Here's what carbon tax in the N.W.T. will look like

The government of the Northwest Territories is releasing its plans to implement a carbon tax in the territory. People can expect to see the tax on fuels to start July 1, 2019.

People can expect new tax benefits, rebates on heating homes and small businesses

Emissions are released from a smokestack in Trail, B.C., in November 2012. People in N.W.T. can expect to see the carbon tax on fuels starting July 1, 2019. Initially it will charge $20 per tonne of greenhouse gas emissions, gradually increasing it to $50 per tonne by 2022, according to the plan. (Darryl Dyck/Canadian Press)

The Northwest Territories government has released its plan to introduce a carbon tax in the territory — and it's scheduled to start next summer.

On Wednesday, the government announced its plans, saying it wants to "minimize impacts on the cost of living and doing business in the N.W.T." It estimates that measures it will introduce along with the tax will actually result in a net reduction in the cost of living in the territory.

The territorial government signed onto a pan-Canadian framework to fight climate change introduced in December 2016. That framework involves implementing carbon pricing as one of the many ways to reduce emissions and reliance on fossil fuels.

People can expect to see the carbon tax on fuels starting July 1, 2019. Initially it will charge $20 per tonne of greenhouse gas emissions, gradually increasing it to $50 per tonne by 2022, according to the plan.

The territory burns almost half-billion litres of gasoline, diesel, propane and other fossil fuels each year. The tax will be charged directly on any fuel sold in the territory, but it will affect the cost of almost all goods and services.

We are implementing it in a way that reflects our northern realities.- Robert C. McLeod, N.W.T. Finance Minister

Transportation accounts for almost 60 per cent of the fuel burned in the territory. The tax will increase costs of shipping everything from groceries to clothing. Those costs will be passed on to consumers.

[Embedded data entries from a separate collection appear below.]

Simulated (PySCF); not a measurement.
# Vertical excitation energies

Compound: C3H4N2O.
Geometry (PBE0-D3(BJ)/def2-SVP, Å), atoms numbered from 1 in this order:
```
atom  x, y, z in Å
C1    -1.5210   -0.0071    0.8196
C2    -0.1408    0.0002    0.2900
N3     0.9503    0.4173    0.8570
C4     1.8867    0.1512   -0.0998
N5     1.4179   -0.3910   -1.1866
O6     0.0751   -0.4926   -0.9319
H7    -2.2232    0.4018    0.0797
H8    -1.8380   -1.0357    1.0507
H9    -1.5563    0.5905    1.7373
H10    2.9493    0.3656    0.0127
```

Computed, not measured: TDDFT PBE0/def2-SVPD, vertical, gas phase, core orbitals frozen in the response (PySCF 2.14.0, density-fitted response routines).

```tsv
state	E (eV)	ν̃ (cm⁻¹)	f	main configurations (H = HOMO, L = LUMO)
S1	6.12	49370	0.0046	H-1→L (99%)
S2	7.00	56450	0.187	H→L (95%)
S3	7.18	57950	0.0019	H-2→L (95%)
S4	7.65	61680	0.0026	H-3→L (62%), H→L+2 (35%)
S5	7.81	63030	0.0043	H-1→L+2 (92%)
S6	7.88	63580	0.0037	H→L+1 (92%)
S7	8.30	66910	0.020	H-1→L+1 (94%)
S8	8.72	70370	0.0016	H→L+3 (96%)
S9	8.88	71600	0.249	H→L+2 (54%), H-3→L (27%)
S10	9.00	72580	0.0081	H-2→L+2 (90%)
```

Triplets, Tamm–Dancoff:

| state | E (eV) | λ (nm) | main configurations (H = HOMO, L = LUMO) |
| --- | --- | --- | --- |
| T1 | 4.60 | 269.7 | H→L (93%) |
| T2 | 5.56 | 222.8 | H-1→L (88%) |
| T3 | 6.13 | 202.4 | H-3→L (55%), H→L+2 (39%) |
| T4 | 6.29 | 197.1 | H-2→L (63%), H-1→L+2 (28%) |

The N.W.T government estimates that the new tax will add about $16 million to government revenues the first year, increasing to about $54 million by 2022. 

Exclusions and rebates

The territorial government has provided a list of exclusions and rebates in their plan:

  • Carbon tax is excluded on aviation fuel.
  • A 100 per cent rebate of carbon tax for heating fuel for most residents, business, governments. It's expected to save homeowners about $500/year and renters about $300/year, depending on the size and location of the home. Small businesses can expect to see between $1,000 and $5,000 rebates. Municipal and community governments can expect to save about $100,000 in Yellowknife and Inuvik, and $30,000 in smaller communities.
  • A new tax benefit called "Cost of Living Offset" to reduce impacts for families. Once fully implemented, it will provide $260/year for adult residents and $300/year per child. The benefit will increase annually, and will be delivered through tax returns from the Canada Revenue Agency, on behalf of the N.W.T. government
  • Rebates to the N.W.T. Power Corporation for its carbon tax paid to produce electricity, "to ensure electricity rates do not increase."
  • A rebate program for large greenhouse gas emitters — like diamond mines and oil facilities. Annual rebate will be given for 75 per cent of their carbon tax collected on heating fuel and "non-motive" diesel; remainder 25 per cent will be held in trust accounts for investments to reduce emissions.

The territorial government estimates the measures will result in a net reduction in the cost of living for a family of four of about $400 annually by the time the tax is fully introduced in 2022.

The government also lists some clean-energy projects it plans to pursue over the next five years, like the Inuvik wind farm and several solar energy projects in smaller communities like Tulita, Tsiigehtchic and Paulatuk.

Plan 'balances' cost of living

Previously, northern leaders had vowed to make sure carbon tax won't hurt northern economies, or further drive up the cost of living.

In a news release Wednesday, N.W.T. Finance Minister Robert C. McLeod said the territory's plans for carbon pricing "balances" the high cost of living for people and the need to address climate change. 

"We are implementing it in a way that reflects our northern realities," he stated in the release.